The following documents previously filed with the Securities and
Exchange Commission (the "Commission") by the Registrant or the Plan are
incorporated by reference in this Registration Statement:
(i) The Registrant's Annual Report on Form 10-K for the year
ended December 31, 1997 (File Number, 1-3919);
(ii) The Registrant's Quarterly Reports on Form 10-Q for the
quarters ended March 31, 1998, June 30, 1998 and September 30, 1998;
(iii) The Registrant's Current Report on Form 8-K filed on January
16, 1998; and
(iv) The Registrant's Registration Statement on Form 8-A filed on
April 29, 1968.
All documents subsequently filed by the Registrant or the Plan
pursuant to Sections 13(a), 13(c), 14 and 15(d) of the Securities Exchange Act
of 1934, as amended (the "Exchange Act"), prior to the filing of a
post-effective amendment to this Registration Statement which indicates that
all the shares of Common Stock offered hereby have been sold or which
deregisters all of such shares then remaining unsold, shall be deemed to be
incorporated by reference in this Registration Statement and to be a part
hereof from the date of filing of such documents. Any statement contained in a
document incorporated or deemed to be incorporated by reference herein shall be
deemed to be modified or superseded for purposes of this Registration Statement
to the extent that a statement contained herein modifies or supersedes such
statement. Any such statement so modified or superseded shall not be deemed,
except as so modified or superseded, to constitute a part of this Registration
Statement.
ITEM 4. DESCRIPTION OF SECURITIES.
Not applicable.
ITEM 5. INTERESTS OF NAMED EXPERTS AND COUNSEL.
Not applicable.
ITEM 6. INDEMNIFICATION OF OFFICERS AND DIRECTORS.

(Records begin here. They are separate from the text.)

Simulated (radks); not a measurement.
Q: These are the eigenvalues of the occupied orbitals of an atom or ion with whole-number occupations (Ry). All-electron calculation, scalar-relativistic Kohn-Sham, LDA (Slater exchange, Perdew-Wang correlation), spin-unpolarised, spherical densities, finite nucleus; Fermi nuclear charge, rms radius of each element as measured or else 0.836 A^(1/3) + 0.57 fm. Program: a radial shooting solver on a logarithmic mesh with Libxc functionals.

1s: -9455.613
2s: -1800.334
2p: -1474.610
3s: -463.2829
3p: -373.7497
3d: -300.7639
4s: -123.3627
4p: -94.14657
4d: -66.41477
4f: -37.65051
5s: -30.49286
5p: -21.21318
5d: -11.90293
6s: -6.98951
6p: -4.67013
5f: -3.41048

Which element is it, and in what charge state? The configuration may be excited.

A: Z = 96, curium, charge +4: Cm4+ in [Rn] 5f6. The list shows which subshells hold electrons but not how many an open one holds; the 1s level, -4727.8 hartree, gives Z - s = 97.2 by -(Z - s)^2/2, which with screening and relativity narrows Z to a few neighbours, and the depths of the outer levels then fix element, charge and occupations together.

Section 145 of the Delaware General Corporation Law ("DGCL") provides
that, to the extent a director, officer, employee or agent of a corporation has
been successful on the merits or otherwise in defense of any action, suit or
proceeding, whether civil, criminal, administrative or investigative or in
defense of any claim, issue, or matter therein (hereinafter a "Proceeding"), by
reason of the fact that he is or was a director, officer, employee or agent of
a corporation or is or was serving at the request of such corporation as a
director, officer, employee or agent of another corporation or of a
partnership, joint venture, trust or other enterprise (collectively an "Agent"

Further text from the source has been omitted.